BASIC DATAVISUALISATION PROJECT WORKFLOW
SETTING UP A DATAVISUALISATION PROJECT
This simplified illustration aims to explain the role of each service we usually encounter in a data-visualisation project : from the raw data on your desktop (CSV, XLS…) to an online interactive data-visualisation/valorisation service (a website for instance).
Note : this illustration simply lists all those services, but an online data-visualisation service could either contain all those necessary services (as a monolithic app) or be just one part of inter-operable services (as Apiviz).
illustration
BASIC DATA WORKFLOW THROUGH SERVICES
Usually in a data-visualisation project an user owning data - aka the data producer - would like to show its original and raw data in an interactive and prettier form. The “raw data” could be a csv or excel file, or even a json.
To do interactive visualisation (show charts, diagrams, maps… corresponding to the original spreadsheet), the data must be :
uploaded online
so the data is accesible on the web and not only on the data producer’s laptop. This is the upstream part of the data workflow.
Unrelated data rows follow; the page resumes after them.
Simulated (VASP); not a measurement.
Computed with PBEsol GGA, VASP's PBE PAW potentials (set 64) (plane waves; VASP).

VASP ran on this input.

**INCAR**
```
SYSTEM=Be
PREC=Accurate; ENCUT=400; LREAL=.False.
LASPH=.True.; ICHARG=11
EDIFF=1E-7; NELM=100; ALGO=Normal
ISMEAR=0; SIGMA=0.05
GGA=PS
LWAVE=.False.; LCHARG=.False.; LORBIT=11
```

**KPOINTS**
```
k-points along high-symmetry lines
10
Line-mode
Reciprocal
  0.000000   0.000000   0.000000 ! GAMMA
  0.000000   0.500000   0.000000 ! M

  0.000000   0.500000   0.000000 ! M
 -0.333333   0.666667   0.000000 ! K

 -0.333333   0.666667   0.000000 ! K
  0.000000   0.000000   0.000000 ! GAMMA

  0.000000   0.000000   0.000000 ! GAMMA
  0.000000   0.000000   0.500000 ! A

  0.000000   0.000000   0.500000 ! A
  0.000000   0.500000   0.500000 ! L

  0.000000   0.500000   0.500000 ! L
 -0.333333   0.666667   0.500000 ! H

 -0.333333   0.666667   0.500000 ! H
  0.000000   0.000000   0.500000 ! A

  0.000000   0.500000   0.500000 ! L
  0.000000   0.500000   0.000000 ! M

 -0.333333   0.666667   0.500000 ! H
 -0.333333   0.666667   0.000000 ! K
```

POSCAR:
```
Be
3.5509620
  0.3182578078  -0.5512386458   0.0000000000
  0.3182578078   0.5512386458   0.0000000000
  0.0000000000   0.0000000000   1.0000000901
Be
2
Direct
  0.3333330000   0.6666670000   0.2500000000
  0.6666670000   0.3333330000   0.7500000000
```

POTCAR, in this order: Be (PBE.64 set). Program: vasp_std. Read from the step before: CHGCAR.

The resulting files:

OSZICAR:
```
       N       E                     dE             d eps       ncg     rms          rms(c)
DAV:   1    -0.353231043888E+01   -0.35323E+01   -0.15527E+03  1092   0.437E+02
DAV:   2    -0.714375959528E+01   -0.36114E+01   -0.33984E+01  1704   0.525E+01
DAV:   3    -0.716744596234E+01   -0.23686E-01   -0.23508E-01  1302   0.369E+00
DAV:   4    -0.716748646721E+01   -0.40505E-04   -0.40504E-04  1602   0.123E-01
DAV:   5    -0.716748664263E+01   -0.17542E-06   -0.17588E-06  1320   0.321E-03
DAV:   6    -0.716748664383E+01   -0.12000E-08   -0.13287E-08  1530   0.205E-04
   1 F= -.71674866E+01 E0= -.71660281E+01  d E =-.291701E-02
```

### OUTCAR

transformed as a requestable dataset
so we could make slices, requests, agregations, … as such this represents the “search engine” part of the process, and usually the transformed data must be stored somewhere on thee web (database, github repo…)
rendered / displayed
this is the data-visualisation part of the process. The search engine fetches data slices we requested, and the data slices are transformed into charts, maps, diagrams… or even downloaded downstream
other services
Optionnaly during the second part the data could be enriched from other sources (like adding geo-location to a dataset containing only adresses as text)
Under the “hood” several other services are usually necessary for all those processes to run smoothly, in particular when some users are allowed to modify the original dataset or the data-visualisation configurations. As such authentication services are often required to check the user’s rights on the datasets, whichever action is done on any part of the process.